People always are asking how to be a better screenprinter. Today let’s talk some philosophy with our inspiration coming from power hitter J.D. Martinez who just signed a 110 million dollar contract with the Red Sox, 71 year old hitting instructor Craig Wallenbrock, and Martin Luther King Jr.

How do you make your printing better? Most want the easy answer of the magic white ink, the “s” thread for mesh, the screen at 60 newtons, the new DTS unit, the newest press, the right color sep program, or the hiring or training of just the right person to run your press/shop/screen room…whatever.

Nah.

Printing is a system and everything has to work together and it might be all those things or it might be none of them.

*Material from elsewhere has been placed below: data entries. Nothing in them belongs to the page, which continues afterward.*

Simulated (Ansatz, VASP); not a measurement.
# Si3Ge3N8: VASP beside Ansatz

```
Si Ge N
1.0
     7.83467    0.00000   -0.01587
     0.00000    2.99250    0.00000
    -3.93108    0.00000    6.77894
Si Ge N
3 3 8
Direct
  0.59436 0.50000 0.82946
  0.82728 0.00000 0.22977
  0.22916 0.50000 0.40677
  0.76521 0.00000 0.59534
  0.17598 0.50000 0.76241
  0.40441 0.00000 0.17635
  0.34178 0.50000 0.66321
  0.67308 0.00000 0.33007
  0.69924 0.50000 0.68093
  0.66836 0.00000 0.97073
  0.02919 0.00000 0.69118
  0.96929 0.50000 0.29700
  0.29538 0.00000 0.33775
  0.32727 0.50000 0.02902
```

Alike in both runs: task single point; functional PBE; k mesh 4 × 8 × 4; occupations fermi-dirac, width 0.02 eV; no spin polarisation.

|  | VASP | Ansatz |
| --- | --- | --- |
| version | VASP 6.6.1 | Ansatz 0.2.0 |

J.D. Martinez started as an average major league baseball player (which means pretty damn good,) with some success but pitchers got on to the weaknesses in his swing and he sunk to being a marginal major league player. At that point he went to the hitting guru Craig Wallenbrock who works out of Southern California.

71 year old hitting instructor Craig Wallenbrock. He philosophy on how to be a better hitter just might work for being a better just about anything.

We’ll let Craig take it from here, as reported by Alex Speier in today’s Boston Globe newpaper:

“J.D. Martinez is in many ways a freak. ‘Brave soul’ would be a better way to put it.

He had made it to the big leagues. He had big league time. But he was willing, rather than trying to stay there with what he was doing, to try to get better.

 

Rather than taking a piecemeal approach, Martinez was open to a fundamental overhaul of everything he was doing with his hitting mechanics. With Wallenbrock and Van Scoyoc, he essentially entered a hitting sweat lodge that inspired a vision of his future.

“I sit down and look at film with guys and compare them with the best hitters in the game,” said Wallenbrock. “We look at the stride. We break things down into the particular. They kid me about it, they call me ‘Mr. 4-to-5.’ ”

That is a reference to the traditional 2-to-8 scouting scale in which a 5 represents an average player or skill, a 4 is below average, a 6 is All-Star caliber, and 7’s and 8’s are elite talents with MVP and Hall of Fame skill sets.

“If we put a number 4 on your abilities, and you want to get paid more, you want to advance, you want to move yourself up to a 5, what do you do to go up from 4 to 5? The answer everybody gives is 1,” said Wallenbrock. “I say, ‘That’s the problem.’

“1 is made up of an infinite number of fractions, and each one of those fractions has a whole world or whole universe of knowledge into itself. What you have to do is find out what fractions of 1 you’re off on — it’s usually multiple fractions — and just start working to clear up those little fractions.

“Pretty soon, you get so intrigued by the process of each tiny little thing — maybe your grip, maybe a change in your weight distribution when you start your stride, where you hold your hands, where you stand at the plate — any of these little things start making a difference. It doesn’t make you a whole hitter but it makes you a little bit better.

“The process of 4-to-5 becomes so intriguing that at some point, you don’t care if you get to 5, because you’re enjoying the journey so much to get there. And then you wake up and discover you didn’t reach 5, you went past it. You weren’t even aware of it, and you’re now a 6.”

How to you become an elite screenprinter? Be a “brave soul” and clear up those fractions, work on one today.